US Bancorp reported its first quarterly rise in total commercial loans since the end of 2008. Wells Fargo also reported a quarterly increase in commercial lending, reversing a multi-quarter contraction.
The pickup in corporate borrowing was slight -- about a 1 percent quarterly increase in total commercial loans at each bank -- but it could be a sign that investor fears of another economic downturn are misplaced.
San Francisco-based Wells Fargo said borrowing demand picked up in areas including capital equipment financing and loans to small businesses.
JPMorgan Chase & Co (JPM.N), which reported a jump in third-quarter earnings a week earlier, and Bank of America Corp (BAC.N), which reported a third-quarter profit on Tuesday, also signaled commercial loan demand is rising.
"We've heard it from enough companies now to believe loan demand is there," said Nancy Bush, analyst at NAB Research. "It's embryonic, it may just be a glimmer, but it's there, apparently."
Still, Bush noted there are plenty of headwinds for the banks in the form of regulatory changes that have damped consumer banking profits and concerns over foreclosures and mortgage documentation that have dragged down banks' shares recently.
Wells Fargo executives told analysts the bank is in a better position with regard to possible mortgage issues than its larger peers, because it sold fewer of its mortgages to private investors.
That reassurance, analysts said, helped Well Fargo shares rise nearly 5 percent to $25.75 in late afternoon on the New York Stock Exchange. US Bancorp investors were less worried by mortgage issues given that bank's smaller mortgage servicing business. Its shares were unchanged at $22.81 in late trading.
The broader KBW Banks Index .BKX was down 0.3 percent on Wednesday.
MORTGAGES
U.S. banks have come under fire in recent weeks for filing faulty foreclosure documents with courts. Some imposed a temporary halt to home seizures while they reviewed their foreclosure process.

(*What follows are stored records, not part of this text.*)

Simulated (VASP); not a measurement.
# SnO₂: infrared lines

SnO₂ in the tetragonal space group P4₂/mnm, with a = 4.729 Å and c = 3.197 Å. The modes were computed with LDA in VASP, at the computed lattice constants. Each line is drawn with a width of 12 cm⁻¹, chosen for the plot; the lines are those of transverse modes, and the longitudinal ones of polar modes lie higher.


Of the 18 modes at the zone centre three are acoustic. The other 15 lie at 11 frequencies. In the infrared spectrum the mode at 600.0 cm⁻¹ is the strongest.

US Bancorp and Wells Fargo said they have no plans to halt home seizures and are confident in their foreclosure processes.
Wells Fargo also sought to allay concerns that beset Bank of America on Tuesday, after that bank said it was not sure how many billions of dollars in mortgages it might have to buy back from investors because of faulty documentation.
Wells Fargo said mortgage repurchase demands have fallen in the last two quarters.
DIVERGING REVENUES
Both banks said they are seeing lower loan losses, but US Bancorp continued to add to its cushion against future bad loans, while Wells Fargo released $650 million from its loss reserve.
The two banks' loan loss trends were similar, but their revenues diverged.
US Bancorp, bolstered by its large fee-based businesses, said quarterly revenue rose 8 percent.
Wells Fargo, the fourth-largest U.S. bank, reported a 7 percent decline in revenue, hurt by regulatory changes and lower gains on investments.
Minneapolis-based US Bancorp said profit climbed more than 50 percent to $908 million, or 45 cents a share, from $603 million, or 30 cents a share, a year earlier. Analysts on average expected earnings of 43 cents a share, according to Thomson Reuters I/B/E/S.
Wells Fargo reported that earnings increased to $3.34 billion from $3.24 billion a year earlier. Earnings per share rose to 60 cents from 56 cents in the year-earlier period and beating analysts' average expectations of 55 cents a share.
(Reporting by Elinor Comlay, additional reporting by Joe Rauch; Editing by Steve Orlofsky and Matthew Lewis)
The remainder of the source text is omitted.